Of his performance against Brunswick, Cornette said, “I felt pretty good about it. It really didn’t hit me that it was against such a good team until about two or three days after, when we were talking about it in practice.”

Going into the game, the Vikings were ranked seventh in the state at the Division III level of the Virginia Independent Schools Athletic Association, and prior to that, they had been ranked as high as fourth.

Suffolk Christian has taken on the challenge of playing several VISAA teams from different division levels this season, and generally, Cornette has been the one facing them on the mound.

Norfolk Christian School ended as the runner-up in the Tidewater Conference of Independent Schools tournament this year, and SCA faced the Ambassadors on April 7. The Knights played them close, narrowly falling 3-2 as Cornette threw all seven innings.

“We didn’t hit the ball great, but his pitching gave us a chance,” Moose said.

Cornette also did well against Peninsula Catholic High School on March 19, despite the 4-3 loss for Suffolk Christian.

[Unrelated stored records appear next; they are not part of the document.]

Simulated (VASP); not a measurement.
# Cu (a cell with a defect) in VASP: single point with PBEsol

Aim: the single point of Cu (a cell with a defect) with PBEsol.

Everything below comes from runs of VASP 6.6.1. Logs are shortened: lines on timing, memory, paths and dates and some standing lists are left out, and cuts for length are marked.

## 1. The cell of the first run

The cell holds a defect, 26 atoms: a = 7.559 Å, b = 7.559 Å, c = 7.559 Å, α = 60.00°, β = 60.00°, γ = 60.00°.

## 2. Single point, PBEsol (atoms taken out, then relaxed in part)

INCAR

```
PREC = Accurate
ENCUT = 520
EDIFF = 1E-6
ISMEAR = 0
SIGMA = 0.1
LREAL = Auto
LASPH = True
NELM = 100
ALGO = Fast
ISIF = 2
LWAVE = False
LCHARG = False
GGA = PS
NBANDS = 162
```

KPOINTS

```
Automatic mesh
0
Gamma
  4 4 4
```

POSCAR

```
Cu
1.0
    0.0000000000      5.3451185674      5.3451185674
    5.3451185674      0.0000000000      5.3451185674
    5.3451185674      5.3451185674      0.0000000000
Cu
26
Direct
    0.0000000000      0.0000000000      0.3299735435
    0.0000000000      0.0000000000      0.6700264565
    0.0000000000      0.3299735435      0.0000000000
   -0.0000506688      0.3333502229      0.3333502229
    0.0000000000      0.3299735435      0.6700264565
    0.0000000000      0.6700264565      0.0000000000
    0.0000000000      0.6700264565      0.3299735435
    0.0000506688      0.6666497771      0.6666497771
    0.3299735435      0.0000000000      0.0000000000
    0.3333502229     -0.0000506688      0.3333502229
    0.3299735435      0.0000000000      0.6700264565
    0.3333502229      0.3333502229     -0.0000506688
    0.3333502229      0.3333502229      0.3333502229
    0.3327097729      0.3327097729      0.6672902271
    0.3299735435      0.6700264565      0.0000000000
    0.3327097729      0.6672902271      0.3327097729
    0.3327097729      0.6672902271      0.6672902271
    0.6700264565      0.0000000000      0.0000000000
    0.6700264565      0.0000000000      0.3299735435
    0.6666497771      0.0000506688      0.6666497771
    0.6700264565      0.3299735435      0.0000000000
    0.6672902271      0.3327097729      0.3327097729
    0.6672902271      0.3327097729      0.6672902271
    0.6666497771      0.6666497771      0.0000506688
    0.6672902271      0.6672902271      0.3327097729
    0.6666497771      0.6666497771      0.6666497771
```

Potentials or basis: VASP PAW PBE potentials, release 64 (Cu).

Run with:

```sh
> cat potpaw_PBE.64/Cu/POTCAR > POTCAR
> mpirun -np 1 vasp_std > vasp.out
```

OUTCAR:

“I put him in some tough, tough situations, and he’s come through all year on the mound for us,” Moose said.

Though Cornette is attending Suffolk Christian this year, he has spent most of his life as a home school student. And while it may not have been part of the official curriculum, baseball is taught to anyone living in the Cornette household.

Michael Cornette said he got his start in baseball “when I was probably right out of the womb.”

“My dad would always sit on the couch and watch Orioles baseball,” he said, and if not that, he would be listening to games on the radio.

Cornette said he fell in love with the sport “when I was knee-high to a grasshopper.”

His father, Scott Cornette, admitted, “If he didn’t like the sport, I don’t know what I’d do,” because he and his wife, Stephanie Cornette, are so into it.

Michael’s love of baseball and time spent studying it with his dad have made him better on the diamond and have bonded father and son.

“I think that’s what brought me and my dad really close together was baseball,” he said.

“It’s just been kind of a bond between us,” Scott Cornette said.

The elder Cornette serves as an assistant coach for the Knights and has been pleased with his son’s play this season.

“He just has really kind of come into his own this year,” he said. “There’s no question that he’s a student of the game.”